May 18--A coal ash pond in Robeson County and five in Chatham County are scheduled to be closed by 2024, state officials said Wednesday.
Residents who live near the ponds had asked that they be closed sooner.
The state Department of Environmental Quality released proposed classifications for 25 coal ash sites around the state. The classifications determine when the sites will be closed.
State officials said in a statement that work either planned or already underway at some sites could change the risk posed by the coal ash ponds. They are asking lawmakers to give them the opportunity to reconsider the classifications in 18 months.
State officials said the classifications are based on the current risk that each pond poses to public health and the environment.
All 25 sites, including the ones in Robeson and Chatham counties, will be classified as intermediate risks, which sets them for closure by 2024, according to a statement from state environmental officials. Eight other sites were mandated by state law as high risk and will be closed by 2019.
The classifications will become final in 60 days.
At a public hearing in March, four speakers pleaded for Duke Energy's former Weatherspoon power plant in Robeson County to be closed and cleared of coal ash before 2024. At a similar meeting in Pittsboro that month, residents who live near the Chatham County coal ash ponds and environmental activists urged state officials to make Duke Energy clean up that site sooner.
Environmental activists say about a half million people, including Fayetteville residents, get their drinking water from the Cape Fear River, which flows by the Chatham County site.
Donald R. van der Vaart, secretary of the state environmental department, said in the statement that deadlines in the coal ash law are too compressed to allow adequate repairs to be completed.

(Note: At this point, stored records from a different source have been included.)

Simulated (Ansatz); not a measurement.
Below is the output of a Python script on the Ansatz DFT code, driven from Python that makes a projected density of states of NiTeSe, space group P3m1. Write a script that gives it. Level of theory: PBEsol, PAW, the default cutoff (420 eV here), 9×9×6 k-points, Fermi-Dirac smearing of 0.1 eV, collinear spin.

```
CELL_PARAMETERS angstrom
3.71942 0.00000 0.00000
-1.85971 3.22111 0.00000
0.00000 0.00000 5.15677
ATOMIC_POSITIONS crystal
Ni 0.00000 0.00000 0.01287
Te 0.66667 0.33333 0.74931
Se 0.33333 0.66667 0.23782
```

"It also does not allow for revisions to the classifications based on new information about a pond's risk to public health and the environment," he said.
Duke Energy released a statement saying that the coal ash sites should be given rankings of low. That classification would mean that the ponds wouldn't have to be closed until 2029.
Duke Energy CEO Lynn Good said in a conference call with reporters that removing water from the ponds and putting a cap over them might be the best option. Low rankings are supported by science and engineering, she said.
Good said Duke Energy is considering options to make sure residents around the sites are satisfied with their water quality. Extending municipal water lines is under consideration, she said.
The N.C. Sierra Club released a statement saying it was pleased that no sites were listed as low priority, but expressed concern about the request to reconsider the classifications in 18 months.
Molly Diggins, director of the N.C. Sierra Club, said the move appears to be a request for unilateral decision making.
"It's unclear what oversight or public input there will be if these classifications can be revisited immediately before the deadline for closure plans," she said. "This is exactly what the legislature sought to avoid when drafting the Coal Ash Management Act."